The HIAPER Pole-to-Pole Observations (HIPPO) field project investigated the carbon cycle and greenhouse gases throughout the atmosphere at various altitudes along flight paths over the Pacific Basin. HIPPO measured profiles of atmospheric gas and particle concentrations from approximately the north pole to the south pole, from the surface of the Earth to the tropopause (the top of the troposphere), five times during different seasons over a three year period from 2009-2011.
The main goal of this program was to determine the global distribution of carbon dioxide and other atmospheric gases by analyzing air samples at various altitudes and latitudes in the Pacific Basin. The following scientific questions were the focus of the project:
- Understanding the global sources (producers) and sinks (storage) for CO2, CH4, and other carbon cycle gases
- Determining large-scale rates of how and where chemicals are transported in the atmosphere around the globe
Limitations of the HIPPO data used in this activity:
- The flights are limited to the Pacific Basin and didn't cover other regions of the globe.

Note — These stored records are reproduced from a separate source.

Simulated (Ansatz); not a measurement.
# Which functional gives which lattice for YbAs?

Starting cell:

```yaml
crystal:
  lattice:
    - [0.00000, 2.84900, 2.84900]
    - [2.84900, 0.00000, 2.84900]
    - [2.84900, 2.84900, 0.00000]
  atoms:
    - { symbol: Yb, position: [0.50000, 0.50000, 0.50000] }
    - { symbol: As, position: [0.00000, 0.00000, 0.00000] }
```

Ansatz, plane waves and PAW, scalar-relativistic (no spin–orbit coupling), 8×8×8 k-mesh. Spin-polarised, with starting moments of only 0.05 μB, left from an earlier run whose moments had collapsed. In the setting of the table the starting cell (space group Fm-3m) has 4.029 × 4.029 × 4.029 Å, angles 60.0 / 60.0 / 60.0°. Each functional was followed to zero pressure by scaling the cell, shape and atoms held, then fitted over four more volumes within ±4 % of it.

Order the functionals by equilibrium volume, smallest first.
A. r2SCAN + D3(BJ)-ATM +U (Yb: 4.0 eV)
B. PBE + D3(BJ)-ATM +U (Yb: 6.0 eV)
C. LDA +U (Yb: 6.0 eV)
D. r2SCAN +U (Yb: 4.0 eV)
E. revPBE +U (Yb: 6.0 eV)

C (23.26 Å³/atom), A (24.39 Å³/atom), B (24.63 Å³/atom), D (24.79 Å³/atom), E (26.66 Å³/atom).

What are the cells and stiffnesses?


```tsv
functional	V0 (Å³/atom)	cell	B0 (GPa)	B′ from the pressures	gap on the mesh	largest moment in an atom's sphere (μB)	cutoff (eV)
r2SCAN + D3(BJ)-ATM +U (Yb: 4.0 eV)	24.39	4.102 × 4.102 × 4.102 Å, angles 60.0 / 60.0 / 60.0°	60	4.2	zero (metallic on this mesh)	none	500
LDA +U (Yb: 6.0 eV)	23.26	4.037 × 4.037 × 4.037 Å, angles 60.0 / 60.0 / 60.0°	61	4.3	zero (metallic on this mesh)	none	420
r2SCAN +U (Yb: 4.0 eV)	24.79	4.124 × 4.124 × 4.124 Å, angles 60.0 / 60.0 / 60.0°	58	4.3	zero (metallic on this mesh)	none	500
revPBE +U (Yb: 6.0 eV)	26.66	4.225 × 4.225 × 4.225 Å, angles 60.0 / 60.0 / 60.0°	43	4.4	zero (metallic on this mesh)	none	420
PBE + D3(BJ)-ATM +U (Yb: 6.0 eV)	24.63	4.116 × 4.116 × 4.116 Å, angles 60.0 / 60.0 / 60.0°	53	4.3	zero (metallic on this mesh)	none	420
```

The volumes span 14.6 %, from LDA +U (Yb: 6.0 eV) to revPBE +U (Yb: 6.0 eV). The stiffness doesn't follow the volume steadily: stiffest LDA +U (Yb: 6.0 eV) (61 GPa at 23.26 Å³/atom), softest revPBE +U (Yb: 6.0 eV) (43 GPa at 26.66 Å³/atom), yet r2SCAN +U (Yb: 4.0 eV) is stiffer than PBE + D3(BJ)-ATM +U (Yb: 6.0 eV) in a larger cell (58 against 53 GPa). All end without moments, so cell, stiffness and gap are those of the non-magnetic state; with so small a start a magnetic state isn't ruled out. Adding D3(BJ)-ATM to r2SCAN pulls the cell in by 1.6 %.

- HIPPO sampled most of the troposphere. At high northern latitudes in winter, it sampled the lower stratosphere, too.
- Each flight occurred on one particular day, which makes the data somewhat sensitive to weather conditions on that day, and each flight series was in one year and things can change from year to year.
Answers to the short response question used in the Evaluation section of this activity:
Student answers may include the following, not limited to:
- Atmospheric CO2 levels would increase in the regions above the fire, but local communities should not be alarmed as the fire plume is mixed rapidly and the concentrations will be less than experienced in a city.
- The South East Trade winds would push the CO2 in the 0-30 degrees latitude band towards the Pacific Ocean and convection will carry it up into the uppermost atmosphere.
- The CO2 levels will be elevated as compared to normal over the ocean.